We go over DDPM (Denoising Diffusion Probabilistic Model), a popular generative model introduced by Ho et al. 2020. The math was mainly deduced by Sohl-Dickstein et al. 2015. This post by 苏剑林 is very helpful.

Goal: generate samples $\sim p_{\rm data}(x).$

Idea: $X_0\sim p_{\rm data}\to X_1\to \cdots \to$ \(X_T\approx \mathcal{N}(0,I).\)

  • Forward/encoding process: $p(x_t\mid x_{t-1})$ gradually destroys structure and adds Gaussian noise with variance schedules $\beta_t^2$, not trainable.

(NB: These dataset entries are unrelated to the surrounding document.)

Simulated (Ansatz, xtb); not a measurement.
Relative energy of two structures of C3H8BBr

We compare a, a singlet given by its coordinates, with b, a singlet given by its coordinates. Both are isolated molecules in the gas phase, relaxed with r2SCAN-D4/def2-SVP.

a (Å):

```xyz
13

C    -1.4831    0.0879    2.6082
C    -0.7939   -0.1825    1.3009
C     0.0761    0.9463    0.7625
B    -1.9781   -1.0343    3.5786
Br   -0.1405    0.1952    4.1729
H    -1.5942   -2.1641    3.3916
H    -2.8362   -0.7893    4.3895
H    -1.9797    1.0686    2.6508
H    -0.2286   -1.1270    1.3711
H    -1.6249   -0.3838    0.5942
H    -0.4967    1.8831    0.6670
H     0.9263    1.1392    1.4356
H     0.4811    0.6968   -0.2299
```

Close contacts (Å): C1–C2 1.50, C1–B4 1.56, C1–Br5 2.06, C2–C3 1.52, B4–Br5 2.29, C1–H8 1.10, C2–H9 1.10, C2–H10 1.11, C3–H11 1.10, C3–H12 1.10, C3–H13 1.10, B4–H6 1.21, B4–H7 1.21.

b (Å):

  • Reverse/decoding process: $q_\theta(x_{t-1}\mid x_t)$ restores structure and recovers $p_{\rm data}$ with $\theta$ to be trained.

  • Note: In the DDPM paper, $\beta_t^{\rm DDPM}=\beta_t^2$. Also, $p\leftrightarrow q$ to coincide with notations from VAE: $q$ is decoding.

DDPM assumptions

  • Forward and reverse processes are Markov.

  • \[X_{t-1} \mid X_t \sim \mathcal{N}(\mu_\theta(X_t,t), \sigma_t^2I).\]
  • $X_t=\sqrt{1-\beta_t^2} X_{t-1}+\beta_t\varepsilon_t,$ where $\varepsilon_t\sim \mathcal{N}(0,I).$

Some direct consequences

Fact 1. $p(x_t\mid x_0)$ is an explicit Gaussian: writing $\alpha_t=\sqrt{1-\beta_t^2}$,

\[\begin{align*} X_t &= \alpha_t X_{t-1}+\beta_t\varepsilon_t = \alpha_t\alpha_{t-1}X_{t-2} +\beta_t\varepsilon_t + \alpha_t\beta_{t-1}\varepsilon_{t-1}\\ &= \alpha_t\cdots\alpha_1 X_0 + \sum_{s=1}^t \beta_s \alpha_{s+1}\cdots\alpha_t\varepsilon_s. \end{align*}\]

Since \({\rm Var} \sum_{s=1}^t \beta_s \alpha_{s+1}\cdots\alpha_t\varepsilon_s = \sum_{s=1}^t \beta_s^2\alpha_{s+1}^2\cdots\alpha_t^2 = 1-\alpha_1^2\cdots\alpha_t^2,\) if $\bar\alpha_t=\alpha_1\cdots\alpha_t,\bar\beta_t=\sqrt{1-\bar\alpha_t^2}$, then \(X_t \mid X_0 \sim \mathcal{N}(\bar\alpha_t X_0, \bar\beta_t^2 I).\)

Fact 2. \(X_{t-1}\mid X_t,X_0\sim \mathcal{N}(\tilde\mu_t(X_t,X_0),\tilde\beta_t^2 I),\) where

\[\tilde\beta_t = \frac{\bar\beta_{t-1}}{\bar\beta_t}\beta_t, \quad \tilde\mu_t(x_t,x_0) = \frac{\bar\alpha_{t-1}\beta_t^2}{\bar\beta_t^2}x_0 + \frac{\alpha_t\bar\beta_{t-1}^2}{\bar\beta_t^2} x_t.\]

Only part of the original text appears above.